Cricket blue print
The one day final was too one-sided to be any sort of contest. Most ODIs coming after the test series are an unwelcome bore yet, after England’s poor performance, it looks like our traditional system will be overhauled.
Tom Hollingworth wrote an excellent article stating that England across the board and field are more than holding their own. There will inevitably be dips and crests in any sporting nation so I am cynical that any overhaul will produce any talent that arrives arbitrarily.
However I do have a blue-print for big bash cricket that could run in parallel with the present infrastructure. I would regionalise the teams into franchises in the South coast (Hampshire and Sussex); South London (Surrey); North London (Middlesex); the West (Gloucestershire and Somerset) ; Wales (Glamorgan); West Midlands (Warwickshire and Worcestershire) ; East Midlands (Leicestershire, Northamptonshire and Derbyshire); Lancashire; Yorkshire; The North East; Scotland; and Ireland .
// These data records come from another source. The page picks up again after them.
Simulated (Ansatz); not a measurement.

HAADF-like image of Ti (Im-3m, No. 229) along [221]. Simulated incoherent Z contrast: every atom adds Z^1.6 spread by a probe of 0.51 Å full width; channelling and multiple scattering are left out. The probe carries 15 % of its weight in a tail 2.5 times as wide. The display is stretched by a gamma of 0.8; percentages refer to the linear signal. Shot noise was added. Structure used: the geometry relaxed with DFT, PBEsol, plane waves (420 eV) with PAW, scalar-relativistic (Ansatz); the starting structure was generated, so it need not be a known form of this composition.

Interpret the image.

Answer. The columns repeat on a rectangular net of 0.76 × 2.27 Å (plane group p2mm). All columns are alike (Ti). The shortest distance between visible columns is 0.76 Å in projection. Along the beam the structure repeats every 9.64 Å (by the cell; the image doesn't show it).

Over the years I have heard criticism of the county structure. The latest is how South Africa improved by reducing its provincial cricket to 6 zones. They had to, as there was a haemorrhage of South African cricketers who could earn more in the Surrey Leagues. There is no such crisis in the counties. County cricket is part and parcel of regional life. Sussex, the oldest county, won nothing for decades until Peter Moores guided them to 3 county trophies, one achieved when Brighton won the play-offs to bring joy to the residents of Sussex. Going back further one of the reasons for the decline of the West Indian cricket was that their cricketers were denied the oxygen of county cricket. Every West Indian legend had a county: Lara at Warwickshire, Holding at Derbyshire, Greenidge at Hampshire, Haynes at Middlesex, Ambrose at Northants, Walsh at Gloucestershire, Richards and Garner at Somerset. Nowadays overseas cricketer virtually use counties for net practice but those I cited identified with their county. Of course there were not just West Indians: Hadlee, Imran Khan and Alan Donald all served their counties well.
English cricket is not broken, it’s chipped so why fix it?